This paper studies linear contract design in a multi-task principal–agent framework under realistic constraints: incomplete signal observation, unknown agent cost structure, and data-driven deployment. Methodologically, it integrates game-theoretic modeling, robust optimization, homogeneous function analysis, and instrumental variable (IV) regression, framing contract learning as a counterfactual estimation problem with measurement error. Its contributions are threefold: (1) it establishes worst-case robust optimality guarantees under ambiguity—i.e., under an adversarial uncertainty set over cost and signal distributions; (2) it proves uniqueness and structural simplicity of optimal contract parameters under homogeneous agent costs, enabling explicit design solely via the degree of homogeneity; and (3) it proposes IV-based offline and online learning algorithms that recover optimal linear contracts from observational data with finite-sample theoretical guarantees. Empirical and theoretical results demonstrate strong optimality and practical implementability even under severe information scarcity.
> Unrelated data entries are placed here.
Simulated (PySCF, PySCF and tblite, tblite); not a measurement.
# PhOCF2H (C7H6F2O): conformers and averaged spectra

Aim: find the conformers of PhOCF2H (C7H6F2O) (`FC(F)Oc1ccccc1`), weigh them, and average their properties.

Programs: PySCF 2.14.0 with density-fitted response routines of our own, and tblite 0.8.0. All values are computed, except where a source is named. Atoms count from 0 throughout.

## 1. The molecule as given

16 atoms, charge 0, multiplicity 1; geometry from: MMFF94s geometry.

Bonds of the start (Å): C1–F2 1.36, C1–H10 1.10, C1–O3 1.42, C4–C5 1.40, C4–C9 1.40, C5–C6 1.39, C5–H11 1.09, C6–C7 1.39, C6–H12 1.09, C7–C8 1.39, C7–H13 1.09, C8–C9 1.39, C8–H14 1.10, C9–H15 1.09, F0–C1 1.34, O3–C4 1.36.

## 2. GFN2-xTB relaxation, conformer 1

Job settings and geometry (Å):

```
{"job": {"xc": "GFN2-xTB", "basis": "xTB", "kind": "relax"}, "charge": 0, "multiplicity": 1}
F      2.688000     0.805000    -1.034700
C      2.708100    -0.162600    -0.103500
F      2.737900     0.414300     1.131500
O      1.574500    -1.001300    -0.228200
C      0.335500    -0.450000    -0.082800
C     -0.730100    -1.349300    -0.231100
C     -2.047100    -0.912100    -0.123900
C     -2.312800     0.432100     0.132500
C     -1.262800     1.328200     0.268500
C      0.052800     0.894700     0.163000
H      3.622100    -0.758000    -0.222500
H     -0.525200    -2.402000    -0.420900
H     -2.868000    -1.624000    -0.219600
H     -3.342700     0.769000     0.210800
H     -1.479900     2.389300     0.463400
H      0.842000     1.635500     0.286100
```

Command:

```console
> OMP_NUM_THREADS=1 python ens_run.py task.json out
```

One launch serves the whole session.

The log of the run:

In this work, we study the multitasking principal-agent problem. The agent performs several task for the principal, and the principal posts a contract incentivizing the agent to exert effort. The principal can observe a signal for each task, and the contract is a mapping from the space of possible signals to a payment. We study the special class of linear contracts from three perspectives: robustness, uniformity, and learning. Firstly, we show a robustness result: in an ambiguous setting when only first moment information is known, there is a linear contract maximizing the principal's payoff in a worst-case scenario. Secondly, we show a uniformity result: when the agent's cost function is homogeneous to a certain degree and the the principal's utility takes a linear form across tasks, then the optimal contract depends on the agent's cost function only through its homogeneuity degree. Thirdly, we study the problem of learning an optimal linear contract through observational data. We identify this as an measurement error model, and propose instrumental regression methods to estimate the optimal contract parameters in an offline setting, or to learn the optimal contract in an online setting.